Army warns it could have trouble handling single war | USA Today

By Tom Vanden Brook

WASHINGTON — Budget reductions could render the Army at “high risk to meet even one major war,” according to documents obtained by USA TODAY, a warning the Army is sounding because it sees another war as inevitable before long.

The dire assessment by top Army officials to Pentagon leaders provides a glimpse of the behind-the-scenes struggle for the future of the military in a time of declining budgets.

The Army provided its assessment as each of the services is conducting a four-year scrub of its strategy and the resources needed to meet it, a process called the Quadrennial Defense Review.

Military budget analysts say the Army is crying wolf. If it changed the way it organizes itself and how it fights, the Army can make do with far fewer soldiers, they say. They say the Army has not fully taken into account President Obama’s 2012 strategic guidance calling for smaller, more agile forces.

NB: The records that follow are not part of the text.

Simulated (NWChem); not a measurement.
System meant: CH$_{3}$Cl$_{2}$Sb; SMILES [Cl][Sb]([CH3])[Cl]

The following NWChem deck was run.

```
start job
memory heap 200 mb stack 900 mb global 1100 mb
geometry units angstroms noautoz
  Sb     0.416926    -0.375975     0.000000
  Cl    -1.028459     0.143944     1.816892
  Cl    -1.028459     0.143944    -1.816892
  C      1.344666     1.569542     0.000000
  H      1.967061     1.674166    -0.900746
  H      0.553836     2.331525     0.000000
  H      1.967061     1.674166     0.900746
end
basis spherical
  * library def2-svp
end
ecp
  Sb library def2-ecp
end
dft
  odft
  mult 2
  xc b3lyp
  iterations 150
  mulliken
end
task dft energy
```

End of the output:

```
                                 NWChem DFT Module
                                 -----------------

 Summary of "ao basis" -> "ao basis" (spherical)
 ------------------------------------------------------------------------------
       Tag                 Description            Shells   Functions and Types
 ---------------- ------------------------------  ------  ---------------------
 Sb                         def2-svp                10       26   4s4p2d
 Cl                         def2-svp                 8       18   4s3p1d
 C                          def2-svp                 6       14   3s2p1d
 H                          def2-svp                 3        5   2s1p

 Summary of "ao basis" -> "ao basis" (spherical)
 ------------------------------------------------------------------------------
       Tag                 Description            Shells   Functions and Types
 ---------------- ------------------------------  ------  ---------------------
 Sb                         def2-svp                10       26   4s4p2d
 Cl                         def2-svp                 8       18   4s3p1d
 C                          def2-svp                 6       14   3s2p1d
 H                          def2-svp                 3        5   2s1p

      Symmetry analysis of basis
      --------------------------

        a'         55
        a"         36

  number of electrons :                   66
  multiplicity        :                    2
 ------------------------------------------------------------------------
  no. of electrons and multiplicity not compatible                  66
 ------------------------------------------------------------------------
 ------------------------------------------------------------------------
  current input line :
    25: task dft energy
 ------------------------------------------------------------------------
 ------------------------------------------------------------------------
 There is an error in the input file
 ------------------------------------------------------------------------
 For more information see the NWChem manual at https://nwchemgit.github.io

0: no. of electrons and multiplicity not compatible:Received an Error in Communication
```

“They can get smaller,” said Todd Harrison, a budget expert at the Center for Strategic and Budgetary Assessments. “They will just have to fight differently. If you can’t even fight one war, what’s the point of having an army?”

Top Army officials briefed Deputy Defense Secretary Ashton Carter late last month on the Army’s future and the risks associated with cutting its forces. The presentation drew dire conclusions about reducing the Army’s size beyond the 490,000 active-duty soldiers — down from a wartime high of 570,000 — it plans to have in 2017.

An Army with 450,000 soldiers is “too small” and at “high risk to meet one major war,” the documents say. The Pentagon has been structured for decades to win two separate wars.

War is likely to break out again, according to the briefing.

The Army did not respond to requests for comment from USA TODAY.

An Army of 450,000 soldiers is not too small to conduct counterinsurgency and stability operations, said a study from the Stimson Center, a non-partisan think tank. “Under such a strategy, powerful ground forces are still needed; they are a critical part of U.S. military capabilities and of our ability to reassure friends and deter potential adversaries,” the report says, but they can be significantly reduced in size.

Size isn’t the key element, said Russell Rumbaugh, a budget expert at the center. More important is preparing a smaller force to deal with operations for a limited time. He pointed out that the Army and Marine Corps expanded rapidly after 2006 to fight the wars in Iraq and Afghanistan.

Harrison said the Army could restructure itself by moving away from its traditional armor and infantry battalions. It could emphasize new capabilities such as missile defense and offense.

“The other services are looking at options in changing their capabilities with a different mix of forces,” Harrison said. They’re finding they can have fewer troops and “be just as effective.”

The CSBA is one of the main contractors for the Pentagon’s Office of Net Assessment, which conducts research to determine the military’s future threats and needs.

Since May, the Army, Marines and Special Operations Command have been emphasizing the importance of ground forces in future conflicts.

The Strategic Landpower Task Force states that some in the defense community believe wars will be fought primarily with weapons fired from a safe distance. The task force was created by the Army chief of staff, Gen. Raymond Odierno; Marine Corps Commandant Gen. James Amos and Adm. William McRaven, commander of Special Operations Command. These commanders said in a statement that operations on land are most effective at achieving national objectives.

They referred to the need to influence what they refer to as the “human domain.” Compelling people to act in U.S. interests is best accomplished by land forces, they said.